Easy sensitivity analyisis when matched sampling is not necessary done with `Matching` package.

Although there are several R packages that implement different matched sampling algorithms, there is no packages that interacts universally with these matching package to implement sensitivity to hidden bias analysis. Currently to perform sensitivity analysis to hidden bias using objects from some matching packages such MatchiIt or designmatch can be time consuming and complicated depending on ones confort with R programming. The rbounds package which is commonly used to perfom sensitivity analysis currently accepts objects from Matching package only. This package gives the user the freedom to perform sensitivity analysis using output from any matching package by simply passing the object to a dedicated function of this package.

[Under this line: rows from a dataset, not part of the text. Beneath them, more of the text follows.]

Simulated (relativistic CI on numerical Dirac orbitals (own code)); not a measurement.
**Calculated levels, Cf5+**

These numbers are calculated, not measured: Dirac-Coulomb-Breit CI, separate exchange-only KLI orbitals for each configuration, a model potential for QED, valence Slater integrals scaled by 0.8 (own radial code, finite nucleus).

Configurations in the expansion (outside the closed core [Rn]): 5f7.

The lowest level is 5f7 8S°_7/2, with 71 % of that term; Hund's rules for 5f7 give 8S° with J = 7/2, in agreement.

Sensitivity analysis for matched sets from any package.

Unlike rbounds which implements sensitivity analysis for matched pairs only, this package contains functions which accept objects from various matching packages in case matched sets rather than matched pair are desirable for a given design. Specific functions in this package transforms and performs sensitivity analysis using these objects from different matching packages. Using this package can save time required to transform objects from matching packages into valid inputs for sensitivitymv or sensitivitymw, the two packages that perform sensitivity analysis for matched sets.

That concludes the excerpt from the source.